The Prairie Spy

Alan “Lindy” Linda

I was 16 years old, still on the farm, eager to make money. So when Virgil, who had just purchased the neighboring farm, hired me, I was eager to go.

He was in the heating, refrigeration, and electric wiring business. Although he was a licensed electrician, he did a various number of things, but on this day, we stopped at a shop on a side street in the town closest to us—Riceville, Iowa. He said that the local excavator-backhoe guy wanted some help.

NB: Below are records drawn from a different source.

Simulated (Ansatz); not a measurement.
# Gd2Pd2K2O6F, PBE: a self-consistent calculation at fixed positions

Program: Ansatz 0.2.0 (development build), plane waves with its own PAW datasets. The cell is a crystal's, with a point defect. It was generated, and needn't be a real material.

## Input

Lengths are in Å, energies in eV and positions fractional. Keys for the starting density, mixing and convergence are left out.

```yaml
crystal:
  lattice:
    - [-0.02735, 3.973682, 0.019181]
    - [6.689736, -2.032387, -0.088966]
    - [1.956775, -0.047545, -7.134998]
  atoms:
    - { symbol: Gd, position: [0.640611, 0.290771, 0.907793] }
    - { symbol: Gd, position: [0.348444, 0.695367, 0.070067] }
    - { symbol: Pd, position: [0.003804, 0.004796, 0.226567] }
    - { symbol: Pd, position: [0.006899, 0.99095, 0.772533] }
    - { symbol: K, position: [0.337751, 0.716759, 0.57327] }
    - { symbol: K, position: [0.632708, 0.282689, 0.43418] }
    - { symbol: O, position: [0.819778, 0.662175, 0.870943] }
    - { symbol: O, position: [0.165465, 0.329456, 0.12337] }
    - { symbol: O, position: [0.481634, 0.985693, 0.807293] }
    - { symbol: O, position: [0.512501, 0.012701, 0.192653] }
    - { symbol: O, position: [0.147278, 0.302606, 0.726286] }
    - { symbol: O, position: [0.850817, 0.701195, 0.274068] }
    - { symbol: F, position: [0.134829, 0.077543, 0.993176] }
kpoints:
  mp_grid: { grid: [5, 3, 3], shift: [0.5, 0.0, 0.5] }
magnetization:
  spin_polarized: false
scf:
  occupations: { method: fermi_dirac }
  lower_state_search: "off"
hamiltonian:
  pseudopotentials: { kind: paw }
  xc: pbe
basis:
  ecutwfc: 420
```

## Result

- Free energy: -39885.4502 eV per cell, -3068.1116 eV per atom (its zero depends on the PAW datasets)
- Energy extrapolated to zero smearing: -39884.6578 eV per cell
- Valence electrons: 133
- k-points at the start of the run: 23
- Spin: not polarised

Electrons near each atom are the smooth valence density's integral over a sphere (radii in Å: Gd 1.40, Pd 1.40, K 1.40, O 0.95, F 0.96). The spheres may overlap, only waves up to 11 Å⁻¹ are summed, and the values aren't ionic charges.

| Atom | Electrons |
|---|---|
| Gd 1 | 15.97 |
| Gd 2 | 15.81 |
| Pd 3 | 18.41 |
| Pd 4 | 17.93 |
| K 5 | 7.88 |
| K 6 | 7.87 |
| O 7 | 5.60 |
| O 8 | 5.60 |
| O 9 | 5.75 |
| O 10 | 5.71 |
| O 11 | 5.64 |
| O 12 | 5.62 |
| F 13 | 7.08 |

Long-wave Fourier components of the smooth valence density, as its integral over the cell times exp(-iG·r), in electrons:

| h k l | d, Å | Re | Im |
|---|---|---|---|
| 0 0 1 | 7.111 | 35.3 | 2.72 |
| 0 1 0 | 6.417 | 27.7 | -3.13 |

The next thing you know—we’ll call the backhoe guy “Digger,”—Virgil and he were standing on the sidewalk in front of a small shop, wondering just where the city water came in. Well, Virgil said, “I’ll see if I can pinpoint it for you.” He went to the service van, dug around in the back, and came out with what I now know was a pair of silver solder brazing rods. They’re round, quite thin, and 18 inches long.

He bent the ends at a 90-degree angle, just enough to fit in his hands, which left most of the rod sticking out in front of him. With that done, he proceeded to walk slowly back and forth along the sidewalk, “hmmming and ahhhing” to himself. Finally, when the rods moved sideways over the same spot in the sidewalk numerous times, he told Digger that the line to dig up was just there.

I was a suspicious teen-ager. I’d had enough adults at various times pull things on me, which either made me look stupid, or got me sick. The sick part was a vividly memorable moment with a mouth full of snoose (chewing tobacco), followed by an even more memorable retching and gagging and then having to bale straw in the hot August sun.

So I was suspicious about these two grownups wandering up and down the sidewalk, making believe that those two metal rods were actually doing something. I went from suspicious to resistant to rebellious when Virgil insisted that I try it.

“Excuuuuuuse me,” I said, allowing as to how I may have ridden the turnip truck into town, but I hadn’t yet fallen off it, and wasn’t about to be convinced to jump now by two guys waving coat hangers around. They seemed to get quite a big chuckle out of my protestations.

It had only been a couple of weeks beforehand that Virgil and I were down in some dark, poorly-lit basement looking in the dark for a freezer to fix. After searching around for some light, Virgil instructed me to reach over and grab a metal water pipe, which I unsuspectingly did. He then licked his pointer finger, stuck it up over his head into an empty light bulb socket, and then with his other hand reached over and grabbed me by the ear.

YIKES!!! I got a pretty good shock. Okay, he said, run up to the van and grab a light bulb, this socket is hot. Not too long after that, he tried to pull that one on me again, so now, him convincing me to look like an idiot with a poor excuse for a tv antenna in my hands wasn’t going to happen.

“You probably can’t do it anyway,” Virgil said. Well. To a teenager, those are the magic words. Next thing you know, I grabbed those rods, listened to him tell me they had to be balanced quite gently, and found that indeed, one can find stuff underground that way.

Dowsing, or devining, it’s called, and it’s viewed by many pretty suspiciously. But I’ve found more than one sewer pipe buried in the concrete in peoples’ basements. I’ve always had water running while I was looking, but I’m not even sure that’s necessary.

When it comes to divining, or dowsing, be prepared for skepticism, though.